How big a sample?

March 23, 2009 By Alan J. Salzberg
Suppose we want to figure out what percentage of BIGbank's 1,000,000 loans are bad. We also want to look at smallbank, with 100,000 loans. Many people seem to think you'd need to look at 10 times as many loans from BIGbank as you would for smallbank.


The fact is that you would use the same size sample, in almost all practical circumstances, for the two populations above. Ditto if the population were 100,000,000 or 1,000.


The reasons for this, and the concept behind it, go back to the early part of the 20th century when modern experimental methods were developed by (Sir) Ronald A. Fisher. Though Wikipedia correctly sites Fisher in its entry on experimental design, the seminal book, Design of Experiments, is out of stock at Amazon (for $157.50, you can get a re-print of this and two other texts together in a single book). Luckily, for a mere $15.30, you can get David Salsburg's (no relation and he spells my name wrong! ;-) ) A Lady Tasting Tea, which talks about Fisher's work. Maybe this is why no one knows this important fact about sample size--because we statisticians have bought up all the books that you would otherwise be breaking down the doors (or clogging the internet) to buy. Fisher developed the idea of using randomization to create a mathematical and probability framework around making inferences of data. In English? He figured out a great way to do experiments, and this idea, or randomization, is what allows us to make statistical inferences about all sorts of things (and the lack of randomization is what sometimes makes it very difficult to prove otherwise obvious things).

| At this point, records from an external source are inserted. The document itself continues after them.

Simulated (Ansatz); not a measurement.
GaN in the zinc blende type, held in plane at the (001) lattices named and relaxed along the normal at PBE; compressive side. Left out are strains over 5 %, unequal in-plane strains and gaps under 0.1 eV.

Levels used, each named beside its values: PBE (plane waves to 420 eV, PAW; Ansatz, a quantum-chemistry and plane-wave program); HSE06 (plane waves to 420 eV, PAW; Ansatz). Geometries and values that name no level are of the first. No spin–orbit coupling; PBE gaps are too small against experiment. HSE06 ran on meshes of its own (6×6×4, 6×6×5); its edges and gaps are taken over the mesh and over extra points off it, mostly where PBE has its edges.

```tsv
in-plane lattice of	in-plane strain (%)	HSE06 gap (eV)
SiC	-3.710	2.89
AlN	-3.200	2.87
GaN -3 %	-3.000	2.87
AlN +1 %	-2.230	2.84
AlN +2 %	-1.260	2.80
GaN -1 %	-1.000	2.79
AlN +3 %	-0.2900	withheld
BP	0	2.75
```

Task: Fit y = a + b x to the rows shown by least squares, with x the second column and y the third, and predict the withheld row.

Why doesn't (population) size matter?
To answer this question, we have to use the concept of randomization, as developed by Fisher. First, let's think about the million loans we want to know about at BIGbank. Each of them is no doubt very different, and we could probably group them into thousands of different categories. Yet, let's ignore that and just look at the two categories we care about: 1) good loan or 2) bad loan. Now, with enough time studying a given loan, suppose we can reasonably make a determination about which category it falls into. Thus, if we had enough time, we could look at the million loans and figure out that G% are good and B% (100% - G%) are bad.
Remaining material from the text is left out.